China's Zhou Xiaochuan is either the smartest or most reckless central banker in the world.
Even after its fifth rate cut in nine months on Tuesday, the People's Bank of China (PBOC) is running a monetary policy that's too tight for an economy on the brink. The PBOC is grappling with weakening growth, excessive debt and a plunging equity market that's wreaking havoc on household wealth, corporate profits and business confidence.

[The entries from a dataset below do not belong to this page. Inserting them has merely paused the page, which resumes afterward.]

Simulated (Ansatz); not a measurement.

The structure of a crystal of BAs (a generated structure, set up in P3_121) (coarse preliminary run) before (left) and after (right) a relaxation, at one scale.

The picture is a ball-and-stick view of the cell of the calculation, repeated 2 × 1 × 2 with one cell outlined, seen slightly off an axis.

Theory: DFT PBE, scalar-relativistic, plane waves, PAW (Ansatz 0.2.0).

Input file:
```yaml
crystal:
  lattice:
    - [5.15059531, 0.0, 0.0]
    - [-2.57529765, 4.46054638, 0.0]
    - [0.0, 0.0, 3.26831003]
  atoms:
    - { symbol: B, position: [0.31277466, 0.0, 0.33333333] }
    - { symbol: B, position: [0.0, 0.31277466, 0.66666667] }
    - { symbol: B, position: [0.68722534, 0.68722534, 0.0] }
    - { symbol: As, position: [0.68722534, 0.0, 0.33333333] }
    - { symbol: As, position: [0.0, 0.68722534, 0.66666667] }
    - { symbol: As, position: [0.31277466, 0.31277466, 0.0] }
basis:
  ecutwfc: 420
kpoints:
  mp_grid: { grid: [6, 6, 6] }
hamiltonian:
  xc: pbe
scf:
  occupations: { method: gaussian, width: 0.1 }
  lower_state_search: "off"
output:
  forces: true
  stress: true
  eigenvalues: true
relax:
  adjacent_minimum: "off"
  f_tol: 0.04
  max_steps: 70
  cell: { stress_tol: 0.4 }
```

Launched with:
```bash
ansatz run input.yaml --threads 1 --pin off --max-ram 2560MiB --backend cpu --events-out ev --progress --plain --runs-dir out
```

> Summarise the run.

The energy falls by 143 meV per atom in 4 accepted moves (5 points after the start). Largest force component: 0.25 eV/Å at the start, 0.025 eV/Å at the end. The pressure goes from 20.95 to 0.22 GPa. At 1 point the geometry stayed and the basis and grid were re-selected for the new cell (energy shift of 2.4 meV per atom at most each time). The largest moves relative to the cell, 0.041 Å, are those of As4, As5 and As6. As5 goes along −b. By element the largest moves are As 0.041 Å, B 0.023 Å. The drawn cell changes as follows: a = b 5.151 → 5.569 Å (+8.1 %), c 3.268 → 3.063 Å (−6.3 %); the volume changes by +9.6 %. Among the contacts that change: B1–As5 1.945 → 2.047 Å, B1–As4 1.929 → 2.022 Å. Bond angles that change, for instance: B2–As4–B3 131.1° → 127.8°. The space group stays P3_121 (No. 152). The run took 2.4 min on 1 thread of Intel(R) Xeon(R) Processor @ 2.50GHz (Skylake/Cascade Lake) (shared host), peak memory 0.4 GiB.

So why is Mr Zhou still offering only monetary baby steps over the shock-and-awe recently favoured by Bank of Japan governor Haruhiko Kuroda? It's partly because he wants to prevent China's central bank autonomy from being reduced to a hollow cliche. Mr Zhou's team - well aware that he has a control-obsessed Communist Party looking over his shoulder - wants to make sure President Xi Jinping does his part to restore China's economy.
We'll know soon enough whether Mr Zhou is being reckless. Many commentators have argued the PBOC should initiate quantitative easing. After all, China's overcapacity and debt levels - the country's local governments owe more than Germany's annual gross domestic product - caution against a new round of fiscal stimulus.
If the data on China's economic fundamentals and Shanghai stocks cascade lower in the months ahead, Mr Zhou might have some explaining to do. But, for now, his show of independence is a silver lining amid the ongoing turmoil.
Mr Zhou is an economic moderniser without peer in today's Beijing, and a disciple of former premier Zhu Rongji, China's most important reformer since the pioneering Communist Party chairman Deng Xiaoping.
Mr Zhou's top goal has been to get the yuan added to the International Monetary Fund's Special Drawing Rights programme. But unlike other Chinese policymakers who want to leverage that status to increase the country's global clout, he wants to use it to spur further economic reforms. He knows that once the yuan is recognised as a reserve currency, Beijing will have no choice but to adhere to global economic norms.
While no one outside a tiny circle in Beijing knows for sure, I'd bet Zhou is primarily responsible for the Aug 11 devaluation that sent shock waves across the globe.
While no one outside a tiny circle in Beijing knows for sure, I'd bet Mr Zhou is primarily responsible for the Aug 11 devaluation that sent shock waves across the globe. But Mr Zhou has been holding his fire since then, even as PBOC staff, including research head Lu Lei, call for greater policy coordination with government officials. The PBOC has offered only a modest 25-basis-point cut in the one-year lending rate to 4.6 per cent.
Part of the reason may be that Mr Zhou wants to avoid appearing panicky. But, as deflation pressures mount, he also wants to ensure that all hands from the Chinese central government are on deck. Rather than exacerbate China's property and asset bubbles, Mr Zhou is aiming to reassure markets that Beijing is working to rebalance the economy in the longer run.
"The PBOC would seem to agree, taking a leaf out of the European Central Bank playbook by putting pressure on the government to match its monetary easing with fiscal measures," says Mr Simon Grose-Hodge, head of investment advisory for the LGT Group.
Some fear a bad outcome is inevitable. "The risk that our downside scenario materialises - that China's economy will suffer a hard landing - appears to have increased appreciably and is now close to being our baseline assumption," says Ms Clare Howarth of Oxford Economics. "This would mean average GDP growth closer to 4 per cent over the next five years, rather than our baseline forecast of 5.8 per cent." (China's target is 7 per cent).
If so, Mr Zhou's go-slow approach will be remembered harshly. But he seems content to take inspiration from monetary policymakers who avoided pressure to cut rates and spoke truth to power.
Mr Zhou is channelling not just his mentor, Mr Zhu, but also the West's monetary mavericks. Those include European Central Bank chief Mario Draghi and Paul Volcker, whose fierce independence during his stint running the Federal Reserve from 1979 to 1987 is among the proudest chapters of modern central banking.
Mr Xi is facing pressure from the country's economic elites to put off further reforms, and Mr Zhou is among the few people in China who has the gravitas to play the role of honest broker. It's comforting to see that he feels up to the challenge.